KARACHI: Pace (Pakistan) Limited reported a significant improvement in its financial performance for the nine months ended March 31, 2026, posting a profit after tax of Rs672.63 million, up nearly 170% from Rs249.12 million recorded in the corresponding period last year. The strong earnings were primarily supported by strategic investment disposals, higher other income, and improved financial management.

During the review period, the company’s revenue stood at Rs641.64 million, compared to Rs1.13 billion in the same period of the previous year. The decline was mainly attributed to lower inventory sales, as the previous year’s results had benefited from large-scale property transactions. However, recurring income streams, including rental income and service charges from investment properties, remained stable and continued to support operations.

Despite the lower revenue, Pace’s operating profit almost doubled to Rs837.18 million from Rs424.47 million a year earlier. Other income surged to Rs534.90 million, largely driven by gains from the disposal of investments in subsidiaries and an exchange gain arising from the appreciation of the Pakistani rupee against the US dollar on the company’s Foreign Currency Convertible Bonds (FCCBs).

Finance costs also declined to Rs111.72 million, reflecting the company’s ongoing debt reduction and financial restructuring initiatives, which helped strengthen profitability during the period. Earnings per share increased to Rs2.17, compared with Rs0.80 in the corresponding period last year.

As part of its portfolio optimization strategy, Pace completed the sale of its 56.79% stake in Pace Super Mall (Private) Limited, generating a gain of Rs361.64 million. The company also partially divested its investment in Pace Barka Properties Limited, recording an additional gain of Rs78.18 million. Management stated that these transactions significantly enhanced liquidity and strengthened the balance sheet.

The company also diversified into the media sector by acquiring print and digital media assets from Media Times Limited for Rs860 million. The acquisition includes prominent media brands such as Daily Times, Aaj Kal, Sunday Times Magazine, and several digital platforms, which are expected to generate new advertising, digital content, and brand monetization opportunities.

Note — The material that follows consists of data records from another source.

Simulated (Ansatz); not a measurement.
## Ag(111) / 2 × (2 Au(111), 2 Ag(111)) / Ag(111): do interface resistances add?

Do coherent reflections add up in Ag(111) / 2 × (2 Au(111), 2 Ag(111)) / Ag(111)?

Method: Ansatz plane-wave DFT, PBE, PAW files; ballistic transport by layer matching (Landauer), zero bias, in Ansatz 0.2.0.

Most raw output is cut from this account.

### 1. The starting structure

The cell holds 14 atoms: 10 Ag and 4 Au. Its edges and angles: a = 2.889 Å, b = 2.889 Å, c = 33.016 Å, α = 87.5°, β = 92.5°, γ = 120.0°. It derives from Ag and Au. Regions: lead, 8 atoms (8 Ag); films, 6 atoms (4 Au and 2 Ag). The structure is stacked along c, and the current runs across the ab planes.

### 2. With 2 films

On the operational front, Pace reported progress on its flagship Pace Tower project, with the lobby completed and finishing work on the remaining residential and commercial units underway. The company is actively marketing the remaining inventory and expects to monetize these units over the coming months. Additionally, it signed a memorandum of understanding with DHA Gujranwala for the development and management of a mixed-use commercial hub, while development plans for a project in DHA City Karachi are also advancing.

Looking ahead, management said it will continue focusing on project execution, inventory monetization, recurring income generation, and prudent financial management. The company believes these initiatives, coupled with ongoing debt restructuring efforts, will strengthen its financial position and support sustainable long-term growth.